In my lifetime I have never pushed a human being out of my body. That is not to say I have never given birth. I have given birth to many. By my hand, life has come to tangibles like jewelry creations, an unpublished manuscript, baked goods, artwork, and homes. In the realm of dreams I have birthed a girl who is not afraid to appear in public with food on her clothes, immense creativity in my work with people, forgiveness for the unpardonable, passion, and a flare for the dramatic.
Patrick Porter PHD, tells me often in my Creative Visualization and Relaxation audio sessions, that I am far more capable than I have been led to believe, and far greater than I have yet allowed myself to become. The first time I heard those words a chill ran down my spine as I recalled a powerful recurring voice from my childhood. “Beth has great qualities of leadership, but does not live up to her potential.” Although I have spent a good deal of my life, exceeding in some ways, my potential, the shadow of those words hung, albeit thinly veiled, over many of my accomplishments until fairly recently.
With eight days and less than 300,000 meters standing between here and the finish line, I pause to reflect on some of the potential that has been realized.
- Anyone who ergs 1,000,000 in a month is NO longer looking for her inner athlete – she is an athlete. I AM AN ATHLETE! (as are you)
- By times I become one with the smooth fluid motion of my machine.
- My legs are awesome and POWERFUL. I inherited them from my grandmother who had gorgeous legs well into her 80’s. Over the years a few people have said I have nice legs, and while I would concede that they are long and shapely, I didn’t really see their beauty. I have a whole new respect for these bad boys that can still power through meters in the fourth hour of a heavy mileage demand day.

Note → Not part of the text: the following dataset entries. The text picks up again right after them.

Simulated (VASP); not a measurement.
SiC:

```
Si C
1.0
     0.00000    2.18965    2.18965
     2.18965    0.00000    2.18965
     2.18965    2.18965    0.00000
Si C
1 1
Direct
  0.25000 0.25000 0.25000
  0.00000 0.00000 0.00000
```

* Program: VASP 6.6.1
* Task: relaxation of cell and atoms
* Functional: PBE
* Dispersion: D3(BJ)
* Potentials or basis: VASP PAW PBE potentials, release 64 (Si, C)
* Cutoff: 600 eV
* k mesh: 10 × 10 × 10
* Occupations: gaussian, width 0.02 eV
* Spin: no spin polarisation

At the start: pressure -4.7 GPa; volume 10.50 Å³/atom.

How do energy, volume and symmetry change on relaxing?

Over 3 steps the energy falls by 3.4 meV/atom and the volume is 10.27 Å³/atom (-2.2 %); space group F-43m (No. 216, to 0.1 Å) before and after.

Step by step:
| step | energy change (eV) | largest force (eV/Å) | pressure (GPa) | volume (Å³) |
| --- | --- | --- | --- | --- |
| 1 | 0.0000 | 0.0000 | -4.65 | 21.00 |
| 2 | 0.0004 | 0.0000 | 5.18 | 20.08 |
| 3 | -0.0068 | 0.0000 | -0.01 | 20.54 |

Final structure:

- I am able to push through tremendous pain as it moves day by day to new areas of my body by listening harder to see what it has to say, rather than interpreting ALL discomfort as negative. Is it just muscles that need a bit more time to warm up, demand greater care, a different pace, or do I really need to stop?
- I am capable of equally extreme levels of concentration and relaxation during exertion.
- I can and will complete all workouts by breaking them down to the smallest of goals by telling myself I can do anything for eight minutes, (which grew from two) and usually by the time eight minutes has passed I am over myself and able to keep going.
- At times it feels like I will never get off the erg.
- At times the end is in sight.
What has become clear is that a new labor is underway. When I chose 1 million meters, it was not arbitrary and although I can’t as yet, articulate how I came to that, it was in response to knowing that something new had begun to stir inside of me. Over the course of long, cold, lonely, exciting hours and days it has been slowly taking shape and form. At first, it ‘s namelessness made me a bit uneasy. It was different from anger, or raw emotion. The further I rowed the more it became real.
A few days ago I found myself engaged in the umpteenth battle to stay the course. Exhaustion threatened, and I had already implemented every positive line of self talk. In the very moment that I cried out, once again asking for help to continue moving towards the life I am creating, away from mis-takes of the past, that the new name was revealed to me for the first time. There remains now, only the tiniest apprehension of wondering how Fierce will impact my daily life.
My well meaning significant other said to me the other night, “Who rows a million meters in one month?” The answer is – I do. Fiercely.